Here are some of the economic issues voters should watch for during this campaign.
BY ANDREW RUSSELL GLOBAL NEWS
Climate change and the economy
The effects of climate change are already being felt from coast to coast and that issue has emerged as a key one among voters.
The four main parties are offering different paths forward on how to deal with one of the most pressing threats to Canadian society.
The Liberals will build on their plan that prices carbon at $20 a tonne. That prices will rise $10 each year to $50 a tonne in 2022. The Trudeau government has seen fierce pushback from several provinces and the parliamentary budget officer has warned that Canada will fall short of reaching its Paris climate accord targets under the plan.
Following a push from Conservative premiers in Alberta and Ontario, Scheer has said he will eliminate the carbon tax altogether. Instead, he is proposing tax incentives to target large emitters as part of his $2.5-billion climate plan, touted as “tech not taxes.”
The NDP is calling for $15 billion in federal investments in environmental initiatives to curb greenhouse gas emissions, which they say would create 300,000 jobs.
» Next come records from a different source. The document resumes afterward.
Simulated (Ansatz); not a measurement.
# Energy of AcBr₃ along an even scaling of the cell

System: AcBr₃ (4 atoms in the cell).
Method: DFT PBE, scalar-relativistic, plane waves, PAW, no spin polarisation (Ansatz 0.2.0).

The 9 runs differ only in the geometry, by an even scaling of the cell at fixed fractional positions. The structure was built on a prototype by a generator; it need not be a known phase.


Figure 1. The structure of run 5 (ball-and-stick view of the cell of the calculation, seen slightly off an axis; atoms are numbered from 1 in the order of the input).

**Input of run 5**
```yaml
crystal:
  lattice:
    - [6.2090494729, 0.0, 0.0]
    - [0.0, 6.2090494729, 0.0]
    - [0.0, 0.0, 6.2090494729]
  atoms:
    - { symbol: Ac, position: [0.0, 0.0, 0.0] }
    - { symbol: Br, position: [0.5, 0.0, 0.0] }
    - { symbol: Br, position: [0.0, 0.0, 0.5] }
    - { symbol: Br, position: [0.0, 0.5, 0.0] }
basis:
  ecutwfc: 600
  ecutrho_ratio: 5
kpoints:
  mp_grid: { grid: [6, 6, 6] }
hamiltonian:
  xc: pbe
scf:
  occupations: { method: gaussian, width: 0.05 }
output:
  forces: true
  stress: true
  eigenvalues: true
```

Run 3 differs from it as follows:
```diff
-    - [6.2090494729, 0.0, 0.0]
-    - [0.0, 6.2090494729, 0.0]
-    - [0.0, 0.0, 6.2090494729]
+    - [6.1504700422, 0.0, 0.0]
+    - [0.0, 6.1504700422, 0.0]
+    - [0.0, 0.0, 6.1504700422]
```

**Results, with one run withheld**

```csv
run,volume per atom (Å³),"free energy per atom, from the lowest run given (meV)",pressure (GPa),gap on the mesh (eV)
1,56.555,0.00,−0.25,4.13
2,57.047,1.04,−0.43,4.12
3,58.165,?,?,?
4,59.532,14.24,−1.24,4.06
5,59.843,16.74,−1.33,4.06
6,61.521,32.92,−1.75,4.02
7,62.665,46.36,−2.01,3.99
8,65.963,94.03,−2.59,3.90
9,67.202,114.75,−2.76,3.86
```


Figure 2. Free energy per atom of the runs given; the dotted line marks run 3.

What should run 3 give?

Meanwhile, May’s Greens are promising to transition fossil fuel workers to jobs in the renewable energy sector, which includes job retraining programs and massive cleanup projects designed to create employment. The plan also calls for a carbon price for all emitters that will keep increasing until a transition to renewable energy is complete.
Melanee Thomas, a political science professor at the University of Calgary, said Scheer could struggle on this issue as his plan doesn’t set any targets for greenhouse gas reductions, and voters who have climate change top of might turn to the other parties.
“It’ll be interesting to see how people who — on the environment — think that the Liberals haven’t gone far enough, how will they choose between, say, the NDP versus the Greens?” Thomas said.
Pipelines and Alberta
The oil and gas sector is Alberta’s largest industry and voters there have been pushing to build pipelines to get more oil to global markets.
The Trudeau government ultimately bought the Trans Mountain pipeline from Kinder Morgan to help complete the project despite objections from First Nations and the B.C. government.
The Conservatives want to move ahead with the pipeline and have also promised to kill Bill C-69, which the federal government introduced to overhaul Canada’s regulatory process for large resource projects.
The NDP and Greens have vowed to kill the pipeline outright.
“What the Liberals need to do is to say that they are credible actors on the economy and credible actors on the environment,” Thomas said. “And that’s a bit of a difficult needle to thread.”
Jobs, jobs, jobs
The middle class was a major talking point for candidates in 2015 and it will likely be heard again at campaign stops as leaders crisscross the country.
The Liberals come into this election on a jobs high. Unemployment is at a record low and there are more than a million more Canadians working now than when Trudeau became prime minister.
However, Darrell Bricker, CEO of Ipsos, said the Liberals will have to convince voters that things have gotten better over the last four years despite ongoing economic worries.
“Some people aren’t feeling like they’re doing well financially, so there is a bit of a disconnect,” he said.
The other three parties are selling voters on the idea that things could be better. Scheer is pledging lower taxes and “more money in your wallet” while Singh is promising 300,000 new jobs as part of his party’s climate change plan.
The Canada Child Benefit has been a key part of the Liberals’ policies aimed at “the middle class and those working hard to join it.” The benefits have given roughly $23.7 billion to about 3.7 million Canadians and their families, according to the government. The Liberals recently announced the maximum benefit will increase to $6,639 for each child under the age of six and $5,602 for each child between the ages of six and 17.
Scheer says he will make maternity and paternal benefits “tax-free,” providing a non-refundable tax credit of 15 per cent, and include a corresponding credit to apply in Quebec.
The NDP is planning to invest $1 billion in affordable child care in 2020 with plans to grow that investment annually. The Greens have yet to release any specific plans in this area.
Tackling wireless bills
Rising cellphone and internet bills will be a popular target of campaigns this election.
The NDP has announced it would impose a “price cap” on monthly bills that it estimates will save households about $10 a month for each service.
The Liberals are preparing a campaign pledge to reduce cellphone and internet costs either through a cap on monthly bills or by requiring major service providers to offer mobile virtual network operators
The Greens have pledged to “mandate affordable cellphone plans,” but have not provided any specifics yet. The Conservatives have not released a plan but say more details will be available in the coming weeks.